JERUSALEM (Reuters) - Israel Sunday made public the names of hundreds of Palestinian prisoners it will free in exchange for soldier Gilad Shalit as part of a deal it reached with Hamas.
Israelis who oppose the freeing of the prisoners, some serving life sentences for deadly attacks, now have 48 hours to appeal to the country's highest court to prevent the release.
The court is not expected to intervene, however. The deal was approved Tuesday by a large majority in the government and has broad public support.
Shalit was captured in June 2006 by Palestinian militants who tunnelled into Israel from the Gaza Strip. He has been held in the Hamas-ruled territory ever since.
The repatriation of captured soldiers, alive or dead, has long been an emotionally charged issue for Israelis. Many have served in the military and see their return as sacrosanct. But they also feel a sting over the release of convicted killers.
The first phase of the prisoner swap involves 450 men and 27 women. Another 550 will be released in about two months, according to officials familiar with the Egyptian-mediated deal.
Some prisoners originally from the West Bank will be sent to the Gaza Strip and other prisoners will be exiled abroad.
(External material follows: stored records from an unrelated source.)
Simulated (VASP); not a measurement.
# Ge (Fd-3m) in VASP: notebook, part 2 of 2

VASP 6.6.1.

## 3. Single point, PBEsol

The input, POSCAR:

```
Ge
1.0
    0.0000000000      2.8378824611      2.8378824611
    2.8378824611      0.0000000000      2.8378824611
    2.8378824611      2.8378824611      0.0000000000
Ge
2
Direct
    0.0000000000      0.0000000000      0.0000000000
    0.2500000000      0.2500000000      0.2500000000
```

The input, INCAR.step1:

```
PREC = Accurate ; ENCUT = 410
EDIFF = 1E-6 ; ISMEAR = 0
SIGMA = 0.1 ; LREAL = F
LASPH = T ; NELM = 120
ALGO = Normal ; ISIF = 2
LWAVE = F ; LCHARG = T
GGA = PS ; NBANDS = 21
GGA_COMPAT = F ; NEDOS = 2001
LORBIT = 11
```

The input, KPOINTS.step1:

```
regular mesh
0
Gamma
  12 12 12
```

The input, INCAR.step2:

One Israeli group opposed to the deal, the Almagor Terror Victims' Association, said the release would lead to further violence and abduction attempts and robs victims of the right to live in peace.
Israel's Prison Service posted the list of those to be let out on its website.
Among the more prominent names is Ahlam Tamimi, who worked as a reporter with a local television station before joining the Hamas armed wing. She received 16 life sentences for helping choose places for suicide attacks and was accused of taking bombers to some of the locations, including a Jerusalem pizzeria in 2001, where 15 people were killed.
Also to be released is Mohammed Al-Sharatha, a leader of the Hamas special elite fighting unit "101" which kidnapped two Israeli soldiers in 1989. The two soldiers were killed. Sharatha was arrested in 1989 and sentenced to three life terms and a separate 30-year-term.